Yes, absolutely! A history of mental health issues and a criminal background is the one condition that I believe permits the repudiation of gun rights. For the sake of human happiness, we must do more to prevent guns from getting into the hands of those who are mentally unstable or have the intent of harm the innocent.
Depends on what you mean by "gun control". I'm not a fan of throwing laws at social problems, even if the cause is noble -- because it's an approach that doesn't work. In an earlier time a Temperance movement tried to address another social problem by banning alcohol; that was a colossal failure and had to be undone.

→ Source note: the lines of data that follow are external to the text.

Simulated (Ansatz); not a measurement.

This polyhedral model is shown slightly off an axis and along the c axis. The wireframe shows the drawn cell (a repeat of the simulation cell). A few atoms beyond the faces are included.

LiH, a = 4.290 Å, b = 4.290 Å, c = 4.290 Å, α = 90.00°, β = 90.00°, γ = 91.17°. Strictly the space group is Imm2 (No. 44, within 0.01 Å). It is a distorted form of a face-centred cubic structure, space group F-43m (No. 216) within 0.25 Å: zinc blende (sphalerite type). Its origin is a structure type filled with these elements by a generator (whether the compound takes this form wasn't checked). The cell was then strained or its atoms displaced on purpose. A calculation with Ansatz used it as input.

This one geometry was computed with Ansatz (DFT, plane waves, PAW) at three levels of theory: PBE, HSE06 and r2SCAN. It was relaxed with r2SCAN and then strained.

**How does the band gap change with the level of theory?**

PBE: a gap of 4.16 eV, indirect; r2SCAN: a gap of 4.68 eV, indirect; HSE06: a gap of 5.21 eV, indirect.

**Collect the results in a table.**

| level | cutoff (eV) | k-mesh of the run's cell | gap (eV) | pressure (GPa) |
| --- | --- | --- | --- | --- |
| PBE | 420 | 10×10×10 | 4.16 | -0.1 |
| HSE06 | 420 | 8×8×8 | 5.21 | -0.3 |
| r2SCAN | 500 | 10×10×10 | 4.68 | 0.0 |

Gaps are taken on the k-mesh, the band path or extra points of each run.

The sobering reality is that if God Herself came down at noon today and declared, "that's it, no more gun manufacturing, anywhere, ever", we'd still have more than enough to arm every man, woman and child in this country. That fact alone tells us what an obsession we have. We're simply not ever going to get on top of that "if we just pass the right laws", and I see that approach mostly as opportunistic politicking to make it look like "we're doing something". We really are not.
This is a
social problem, not so much a legal issue. It's a legal issue insofar as laws protecting against assault, murder, armed robbery etc, and as far as responsible regulation. But the underlying dynamic is an extremely unhealthy obsession with guns and death. As a culture our knee-jerk reaction to any issue that comes up is to shoot it, destroy it, obliterate it, overpower it. The "might makes right" mentality. THAT is what needs to be addressed.
Social values are a FAR more effective behavioural influence than legal deterrents. We've done much with, for example, smoking, which used to be pervasive, socially acceptable, even socially expected. That's been turned around. We've made strides with racism, sexism, homophobia and other prejudiced mindsets. These were by and large not done with laws but with attitudes. Laws can render an assist -- drunk driving for example -- but the goal is to make the attitude a
voluntary one. It's no longer socially acceptable to drunk-drive, smoke, or refer to a black person as "******". It can be done -- if it wants to be done.
Social values are certainly not absolute prevention; gun violence happens in other cultures that don't share this gun fetish like we have. But it can reduce the phenomenon from the epidemic it is to a rare crime.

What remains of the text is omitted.